Design for Artificial Intelligence

Kore
The Startup
Published in
13 min readApr 29, 2020

--

In traditional software systems, outcomes are discrete and the creators are aware of the behaviour of these systems (rigid set of instructions). AI/ML-based systems bring a fundamental shift to this way of thinking where instead of programming a system to do a certain action, it’s creators provide data and nurture them to curate outcomes based on the input. These systems learn over time.

Source: https://woktossrobot.com/aiguide/

Systems with AI/ML components are probabilistic in nature and the product might work differently for different users. There are three key considerations that product creators need to keep in mind when building AI products:

  1. Building trust with users of the AI system
  2. Designing feedback — Helping users improve the AI model
  3. Handling errors and failures — What to do when things go wrong

Building trust with users of the AI system

Because AI-driven systems are based on probability and uncertainty, it is important for users to understand how and when to trust the system. The right level of explanation is key to helping users understand how the system works. When users have the right level of control over the system, they can understand how and when to trust it to help accomplish their goals.

Explaining how the AI system works is key to building trust. When onboarding users it is important to explain what the system can do and how well can it do it.

Users shouldn’t implicitly trust your system, rather the system should help the user in assessing whether a result is trustworthy. There are cases where some users are completely averse to AI decisions while in others they are too trusting of the system. Ideally, both these extremes need to be avoided.

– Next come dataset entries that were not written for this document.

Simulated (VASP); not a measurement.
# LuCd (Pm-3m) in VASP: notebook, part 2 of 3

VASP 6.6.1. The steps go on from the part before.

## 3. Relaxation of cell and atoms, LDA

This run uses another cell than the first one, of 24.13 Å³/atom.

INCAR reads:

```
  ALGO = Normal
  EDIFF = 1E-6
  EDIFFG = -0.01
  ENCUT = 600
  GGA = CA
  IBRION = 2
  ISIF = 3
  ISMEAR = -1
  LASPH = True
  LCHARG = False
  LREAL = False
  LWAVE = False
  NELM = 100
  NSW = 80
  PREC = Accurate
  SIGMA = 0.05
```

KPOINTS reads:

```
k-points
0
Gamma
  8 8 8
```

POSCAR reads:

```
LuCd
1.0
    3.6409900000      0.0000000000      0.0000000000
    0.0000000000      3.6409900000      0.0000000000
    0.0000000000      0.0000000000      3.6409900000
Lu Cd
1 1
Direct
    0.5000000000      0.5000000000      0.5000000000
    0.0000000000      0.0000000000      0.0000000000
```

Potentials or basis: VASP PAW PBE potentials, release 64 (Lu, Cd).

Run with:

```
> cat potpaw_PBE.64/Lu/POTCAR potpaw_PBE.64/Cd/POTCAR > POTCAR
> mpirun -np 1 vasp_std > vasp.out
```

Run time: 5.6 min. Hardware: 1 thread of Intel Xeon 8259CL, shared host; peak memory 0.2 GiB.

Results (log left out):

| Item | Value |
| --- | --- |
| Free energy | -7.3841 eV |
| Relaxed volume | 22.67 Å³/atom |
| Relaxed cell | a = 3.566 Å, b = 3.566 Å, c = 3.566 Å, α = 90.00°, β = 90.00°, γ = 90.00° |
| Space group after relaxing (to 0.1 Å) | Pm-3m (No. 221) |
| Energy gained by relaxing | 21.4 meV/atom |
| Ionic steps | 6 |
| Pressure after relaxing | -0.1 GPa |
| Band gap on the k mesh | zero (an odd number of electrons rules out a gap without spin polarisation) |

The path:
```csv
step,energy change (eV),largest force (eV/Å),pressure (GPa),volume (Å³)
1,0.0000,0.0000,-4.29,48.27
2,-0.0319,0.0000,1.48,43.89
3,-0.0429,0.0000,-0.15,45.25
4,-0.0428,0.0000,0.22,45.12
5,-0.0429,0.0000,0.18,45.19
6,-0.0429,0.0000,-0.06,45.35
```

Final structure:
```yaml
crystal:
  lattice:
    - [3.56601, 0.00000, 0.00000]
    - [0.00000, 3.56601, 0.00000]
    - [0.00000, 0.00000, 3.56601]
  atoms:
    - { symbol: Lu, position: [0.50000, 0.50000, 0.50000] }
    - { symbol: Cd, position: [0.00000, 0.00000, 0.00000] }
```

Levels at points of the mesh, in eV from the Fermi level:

Build trust with the user’s of your AI system by:

  • Explaining how the system uses data
  • Explaining confidence of system results
  • Partially explaining in cases where giving a full explanation would lead to confusion
  • Reducing bias in your datasets

Explaining how the system uses data

Whenever possible, the AI system should explain the following aspects of data use:

Scope
Show an overview of the data being collected about the user and which aspects of the data are being used for what purpose. At the same time, the system should inform the user that a lack of data might mean that they need to use their own judgement. Counterfactuals may be used to explain why the AI did not make a certain decision or prediction.

Scope (Source: https://woktossrobot.com/)

Reach
Explain whether the system is personalized to the user (Spotify daily playlist) or aggregated (Amazon product suggestions) across all users.

Reach (Source: https://woktossrobot.com/)

Editability
Tell users whether they can remove, reset or edit the data being used by the AI system.

Editability (Source: https://woktossrobot.com/)

Explaining confidence of system results

Confidence levels are a readily available AI system output and are a great tool that can be used to explain the workings of an AI system. Confidence levels help users gauge how much trust to put in AI systems.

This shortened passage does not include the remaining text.